All Saints Day Lesson Plan Grades 1-3


Enjoy this All Saints Day lesson plan, suitable for children in grades 1–3.


The children will

  • identify saints as those who have died and now live with God in heaven.

  • recognize that we celebrate the feast of All Saints every November 1.

  • see the saints as examples of how we can live our lives.


Student Handout A (Some of Our Special Friends in Heaven)

Student Handout B (Prayer Service)

Family Handout (Favorite Family Saints)

Book of saints


Initiate a brief discussion about Halloween. Ask: Does anyone know why we celebrate Halloween on October 31? (It is the day before All Saints Day.) If the children are not sure, say: I will write a hint on the board. Write “All Hallow’s Eve.” Say: This is where the name Halloween comes from. Does anyone know what hallow means? (holy) Say: A hallowed person is another name for a saint. We call October 31 All Hallow’s Eve because it is the eve of All Saints Day, which is November 1.

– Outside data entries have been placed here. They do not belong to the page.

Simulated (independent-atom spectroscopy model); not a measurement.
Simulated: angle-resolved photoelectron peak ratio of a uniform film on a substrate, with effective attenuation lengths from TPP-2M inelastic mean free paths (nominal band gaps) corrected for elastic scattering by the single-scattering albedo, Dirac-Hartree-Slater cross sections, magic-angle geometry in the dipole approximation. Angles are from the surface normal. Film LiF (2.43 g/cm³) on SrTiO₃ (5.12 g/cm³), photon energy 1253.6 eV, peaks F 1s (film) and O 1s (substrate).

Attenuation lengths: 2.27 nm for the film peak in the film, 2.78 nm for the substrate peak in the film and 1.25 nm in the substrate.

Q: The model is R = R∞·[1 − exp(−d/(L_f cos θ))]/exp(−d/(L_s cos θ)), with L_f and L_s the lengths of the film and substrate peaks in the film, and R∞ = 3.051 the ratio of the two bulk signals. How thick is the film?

Explain the reason for celebrating the feast of All Saints. Say: November 1 is a special day called the feast of All Saints. It is the day the Church celebrates with all the people who have died and are now with God in heaven. We go to Mass and remember that all these holy people are happy with God.

Then say: Everyone who has lived and died in Jesus’ love is a saint. Some of these people are members of our family, our friends, and our neighbors. We do not know the names of all the saints. Some of these people were so much like Jesus that after they died, the Church said they were definitely in heaven. Do you know the names of some of these saints? (Answers will vary.)

Distribute Student Handout A (Some of Our Special Friends in Heaven), and guide the children in completing it.

Tell the children about patron saints. Say: When we think of the saints in heaven, we think of saints who are special to us. Many people are named for special saints. For example, if someone’s name is Elizabeth or Francis, his or her patron saint would be Saint Elizabeth or Saint Francis. If you have a saint’s name or a favorite saint, share a story with the children about that saint. Ask the children to tell you any saint names they would like you to look up in the book of saints that you brought. Look up the names and read the stories aloud.

Help the children understand that we are all saints-in-the-making. Say: Saints are people who love Jesus and share his love with others. We can all live like the saints even while we are still on earth. Who can think of one way to live like a saint at home? at school? in your neighborhood? When the children have given examples, say: God calls each of us to be saints. We become saints by doing things like those we just mentioned. Then when we die, we will live with God in heaven.


Point out how the saints were people just like us. Say: Saints were people just like us. They felt hungry, tired, angry, and disappointed sometimes, just as we do. But the saints did difficult things even when they didn’t want to because they loved God. Think of one thing you will do today because you love God. [Pause] In your heart, promise God that you will do it even if it is hard.

Lead the children in prayer using Student Handout B (Prayer Service).

Family Component

Print out the handout Family Handout (Favorite Family Saints) and have the children take it home to share with their families.

Enriching the Faith Experience

  • Teach the children the song “When the Saints Go Marching In.”

  • Prepare a Litany of the Saints using the children’s patron saints.

  • Let the children act out skits about some of their favorite saints.